When thinking of historic Christmas traditions, we often find ourselves transformed to the streets of Colonial Williamsburg during the holiday season. While it is true that these homes were decorated with fruit, flowers, wreaths, and leaves, it wasn’t until the Colonial Revival of the 1900s—in the eighteenth century it would be considered eccentric to decorate with fruit that would rot or be devoured by animals.
The practice, which started in Williamsburg in the 1930s, is thought to be inspired from two historic sources: the first is the fifteenth-century Italian sculptor, Luca della Robbia, whose glazed terracotta roundels were adorned with the symbolic leaves and fruit. The second, the Dutch-British sculptor, Grinling Gibbons, whose delicately decorated Baroque garlands can be seen at places like Windsor Castle, Hampton Court Palace, and St. Paul’s Cathedral. Both sources of inspiration had been adopted and adapted by Colonial Williamsburg starting during the restoration period and has become a staple to Colonial decorations around the world today.
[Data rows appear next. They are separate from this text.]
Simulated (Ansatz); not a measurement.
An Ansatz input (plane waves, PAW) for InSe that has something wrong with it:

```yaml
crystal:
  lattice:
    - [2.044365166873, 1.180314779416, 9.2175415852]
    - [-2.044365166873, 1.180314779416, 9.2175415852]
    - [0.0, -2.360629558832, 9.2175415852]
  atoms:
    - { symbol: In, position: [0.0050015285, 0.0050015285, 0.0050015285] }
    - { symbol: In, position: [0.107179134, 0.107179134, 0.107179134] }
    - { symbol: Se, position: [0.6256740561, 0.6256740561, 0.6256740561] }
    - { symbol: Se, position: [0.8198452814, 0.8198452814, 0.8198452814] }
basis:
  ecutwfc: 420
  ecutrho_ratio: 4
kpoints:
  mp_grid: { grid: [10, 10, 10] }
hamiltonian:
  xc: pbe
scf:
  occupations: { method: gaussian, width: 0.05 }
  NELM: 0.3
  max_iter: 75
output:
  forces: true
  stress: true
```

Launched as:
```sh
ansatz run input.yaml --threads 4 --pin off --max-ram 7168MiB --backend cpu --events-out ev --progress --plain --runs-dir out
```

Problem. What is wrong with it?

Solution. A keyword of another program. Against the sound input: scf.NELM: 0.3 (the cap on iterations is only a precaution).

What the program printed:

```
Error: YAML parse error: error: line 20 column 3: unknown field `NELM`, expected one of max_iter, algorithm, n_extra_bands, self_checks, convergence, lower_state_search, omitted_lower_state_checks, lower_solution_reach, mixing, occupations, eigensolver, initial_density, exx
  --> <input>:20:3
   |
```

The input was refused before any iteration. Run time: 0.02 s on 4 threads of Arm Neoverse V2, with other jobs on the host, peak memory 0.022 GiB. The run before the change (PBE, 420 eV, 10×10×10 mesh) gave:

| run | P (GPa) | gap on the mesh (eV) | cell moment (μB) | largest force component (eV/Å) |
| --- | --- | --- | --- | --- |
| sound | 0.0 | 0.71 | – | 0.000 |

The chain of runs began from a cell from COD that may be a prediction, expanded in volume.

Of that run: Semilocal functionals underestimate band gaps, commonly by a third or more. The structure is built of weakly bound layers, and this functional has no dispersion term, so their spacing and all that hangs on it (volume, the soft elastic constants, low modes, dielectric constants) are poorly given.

It is only fitting that when Judi began creating contemporary moulds with swag and wreaths that they started in a traditional Colonial color palette before being transformed into a familiar brocade series being embellished with gold leafing and metallic oils giving a true shimmer and glass-like feel.
This is no exception when it comes to the 2016 Brocade Santa with Gold Swag. Its delicate colors and luminance help to harness the works of della Robbia, Gibbons, and Colonial Williamsburg into an inspiring holiday Santa.